Gorge News and Information
The Dalles Chronicle

Do you have a news tip or event for the newspaper or GorgeNews.com? Contact us! Return to home Return to front page index
Sheldon Ridge evacuation update:
July 26, 12:22 p.m.

Two hundred seventy homes received official notification for voluntary evacuation last night as fire fighters worked to keep flames of the Sheldon Ridge fire away from homes.

A 7 p.m. community meeting at the Civic Auditorium tonight will update local residents on the status of the fire and evacuation. Dave Wells, lead information officer with Oregon Department of Forestry, said it is not likely people will be able to return to their homes today.

Despite the number of evacuees, the Red Cross center set up at St. Peter’s Parish was deserted this morning. Red Cross Disaster Chairman Annadale Rooper said the Red Cross is open and ready to serve people, but that many evacuees were staying with family and friends, in motor homes in store parking lots around town, and at local hotels.

Evacuees are being encouraged to register with the Red Cross, even if they don’t need shelter or other services, to help family and friends locate them.

“It’s amazing how people volunteer,” said Georgia Lousignont, manager of the parish center.

Local businesses called to donate food and area residents had come by to offer a place at their home and to take in pets, according to Rooper and Lousignont.

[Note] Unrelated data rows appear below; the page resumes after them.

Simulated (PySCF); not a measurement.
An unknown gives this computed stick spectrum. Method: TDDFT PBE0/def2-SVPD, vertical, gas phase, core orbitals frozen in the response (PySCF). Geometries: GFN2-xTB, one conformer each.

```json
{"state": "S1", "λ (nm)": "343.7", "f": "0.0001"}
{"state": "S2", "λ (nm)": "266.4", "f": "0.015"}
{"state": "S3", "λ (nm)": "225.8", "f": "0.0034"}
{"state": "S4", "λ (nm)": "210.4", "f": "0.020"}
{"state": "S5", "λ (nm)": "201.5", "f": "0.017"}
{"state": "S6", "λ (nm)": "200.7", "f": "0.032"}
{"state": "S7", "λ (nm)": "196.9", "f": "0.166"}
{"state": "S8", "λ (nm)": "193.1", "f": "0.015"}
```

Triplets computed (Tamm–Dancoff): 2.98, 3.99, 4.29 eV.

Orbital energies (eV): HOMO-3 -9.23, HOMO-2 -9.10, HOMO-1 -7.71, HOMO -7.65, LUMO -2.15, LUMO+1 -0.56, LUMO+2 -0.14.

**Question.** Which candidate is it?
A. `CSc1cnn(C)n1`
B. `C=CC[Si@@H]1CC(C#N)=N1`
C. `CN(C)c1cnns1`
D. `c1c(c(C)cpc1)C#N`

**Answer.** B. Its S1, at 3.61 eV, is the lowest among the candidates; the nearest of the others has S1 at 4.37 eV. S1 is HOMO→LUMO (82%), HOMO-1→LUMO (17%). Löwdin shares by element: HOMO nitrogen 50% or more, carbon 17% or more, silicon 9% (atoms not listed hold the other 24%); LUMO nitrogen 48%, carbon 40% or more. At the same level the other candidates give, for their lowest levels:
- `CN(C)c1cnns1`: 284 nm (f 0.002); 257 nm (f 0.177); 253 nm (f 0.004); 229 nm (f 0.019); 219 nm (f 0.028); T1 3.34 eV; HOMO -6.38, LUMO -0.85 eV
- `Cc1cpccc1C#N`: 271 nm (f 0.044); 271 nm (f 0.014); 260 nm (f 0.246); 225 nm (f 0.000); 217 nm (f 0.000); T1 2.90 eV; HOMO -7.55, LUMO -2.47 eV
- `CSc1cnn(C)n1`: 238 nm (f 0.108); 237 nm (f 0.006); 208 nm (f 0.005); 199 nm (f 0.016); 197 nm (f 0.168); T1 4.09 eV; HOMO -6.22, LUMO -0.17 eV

The fire staging area at Wahtonka High School was busy this morning as fire crews who worked during the night were coming off the fire line to grab some food and recuperate before they are needed again.

Dirty and tired, D.J. Flamming, a firefighter from Dallas, Ore., with ODF, sat in the Wahtonka gym eating breakfast at around 10 a.m. with others in his crew after pulling a 24-hour shift. He was charged with protecting two cabin structures last night and said the fire came pretty close, but the heat was not that bad.

“It was mostly smokey and I saw a lot of helicopter drops right in front of me. I could feel the water from the drop,” he said.

People may call the fire information center at 296-6961 or 296-4751 for additional updates on evacuation.

Wicks Reservoir treatment plant shut down The last time the city’s water treatment plant went off-line, in 1996, it was because of floods. This time, it’s because of fire.

Citizens are asked to do their part during this rare situation by not watering their lawns.

The Dalles’ Wicks water treatment plant, some eight miles out of town off Mill Creek Road, went off-line Thursday at around 5:30 p.m., said city Water Quality Manager Dave Anderson.

The Sheldon Ridge fire, moving east toward Mill Creek Road, is about one and a half to two miles away from the plant, Anderson said this morning.

The plant was evacuated by 6:30 p.m. last night, after all the systems at the plant were shut down. Then, crews spent the night switching the city’s water supply to three city wells.

Given the lower capacity of the wells as opposed to the reservoir that feeds the plant, “we are very strongly asking for voluntary curtailment and a restriction to outside irrigation,” Anderson said.

When the February 1996 floods shut down the plant, water use was just a third of what it is at this time of year, at the height of the irrigation season. Just two million gallons of water per day were used in February 1996, compared to six million gallons a day right now, Anderson said.

While two of the wells have been put into service in recent summers, one of the wells has not been activated — though it has been regularly monitored and tested — for five or six years, he said.

The three wells can supply the city with water indefinitely, Anderson said. Combined, their daily capacity is around four million gallons, and that’s why people are urged to cut outdoor irrigation.

“We can meet the basic needs of the city pumping those wells basically as long as we need to,” Anderson said.

They can produce the four million gallons a day by running around the clock, but that is “a bit hard on them, so we’d like to see our use get back down under three (million gallons), and we’ve been close to six, so that’s why I say we’re looking for about half the use that we’ve been seeing. And again, that’s achievable because the bulk of the use during the summer is outside irrigation.”

Anderson said that with the wells now in use, water customers may notice a cloudiness or different taste to the water. The well water has more minerals than the surface water provided by the plant.

If residents see cloudiness, “we recommend flushing pipes to see if it clears which it should. It’s just a stirring up of accumulated material inside the pipes.”

While irrigation curtailment is not being actively enforced by the city, it has contacted large irrigators, such as the Northern Wasco County Park and Recreation District, and asked them to halt irrigation. “They’ve been very cooperative to turn off some of the big outdoor irrigation water systems.”

Also, city crews removed chlorine tanks from the water treatment plant. “We did remove the chlorine from the water treatment plant so it would not be any risk of compromising it because of the fire,” Anderson said.

Relay for Life event cancelled The Dalles Area Relay for Life, originally scheduled this weekend at Wahtonka Field, has been cancelled as a result of the Sheldon Ridge Fire.

Fire crews are using Wahtonka Field as a staging area, and Relay organizers decided their event would create too much interference with fire crews.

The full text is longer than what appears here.